All the lonely people

I have a confession to make. I am lonely. Painfully so. I didn’t realize this until today, but thankfully, I had University of Calgary professor Michael Keren to inform me of this through an article on Canoe about his new book, “Blogosphere: The New Political Arena.”

I admit that I have not read the book, but if the article accurately depicts its thesis, then it is painfully stupid.

Keren is quoted as saying:

in this world of blogging, which the whole world can read, you have a personal expectation about a readership that’s just not there for the millions of bloggers who are writing their personal feelings.

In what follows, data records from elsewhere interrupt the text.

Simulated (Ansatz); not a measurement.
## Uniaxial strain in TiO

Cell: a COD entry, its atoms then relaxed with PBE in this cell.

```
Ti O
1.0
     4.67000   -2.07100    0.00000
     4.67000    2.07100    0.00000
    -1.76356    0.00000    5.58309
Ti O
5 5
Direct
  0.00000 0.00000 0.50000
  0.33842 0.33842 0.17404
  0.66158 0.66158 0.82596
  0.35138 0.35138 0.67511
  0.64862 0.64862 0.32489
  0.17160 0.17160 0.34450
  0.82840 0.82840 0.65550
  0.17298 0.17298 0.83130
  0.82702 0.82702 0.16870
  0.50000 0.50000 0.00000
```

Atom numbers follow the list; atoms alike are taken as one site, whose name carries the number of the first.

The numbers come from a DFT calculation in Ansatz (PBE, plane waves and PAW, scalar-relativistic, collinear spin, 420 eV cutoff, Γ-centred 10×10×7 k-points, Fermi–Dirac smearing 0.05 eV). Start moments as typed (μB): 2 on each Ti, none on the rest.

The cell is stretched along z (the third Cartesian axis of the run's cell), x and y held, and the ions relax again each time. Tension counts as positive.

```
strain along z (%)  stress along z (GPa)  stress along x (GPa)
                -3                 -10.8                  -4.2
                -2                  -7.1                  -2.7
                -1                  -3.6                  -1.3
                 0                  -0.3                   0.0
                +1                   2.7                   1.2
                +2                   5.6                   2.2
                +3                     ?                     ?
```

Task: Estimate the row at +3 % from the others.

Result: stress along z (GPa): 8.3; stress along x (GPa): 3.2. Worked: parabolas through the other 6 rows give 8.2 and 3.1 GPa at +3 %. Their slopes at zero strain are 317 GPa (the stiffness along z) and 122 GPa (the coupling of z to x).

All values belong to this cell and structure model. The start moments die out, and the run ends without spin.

Many of us end up like Father McKenzie in the ‘Eleanor Rigby’ Beatles song, who is writing a sermon that no one is going to hear. Some of us are going to be embraced by the mainstream media, but the majority of us remain in the dark, remain in the loneliness.

While it’s true that many blogs are written about personal topics, Keren’s description of the blogosphere seems to equate all bloggers as a homogeneous mass. The nine blogs that he follows and chronicles for the purposes of the book seem to be what we would refer to as “cat blogs;” as in someone that blogs the minutia of their lives, including what their cat did today.

To then apply this type of blogger to the rest of the blogosphere is not only ridiculous, it’s academically irresponsible. His description of these particular bloggers as sad and lonely may well be correct, but his statistically irrelevant sample size can certainly not be extrapolated onto the blogosphere (which, remember, is the title of the book) as a whole.

Beyond being reductive, this analysis ignores the core reality of the blogosphere as a major social change. Individually, bloggers do not matter, this much is true. The real social change comes from the democratization of the tools of distribution, once only held by a few. Together, bloggers represent the potential for a major force of change. To equate this force to a few bloggers who live in the woods and talk about their dead cat is like someone in the fifteenth century saying that the printing press is just a bunch of weirdo monks just making bibles.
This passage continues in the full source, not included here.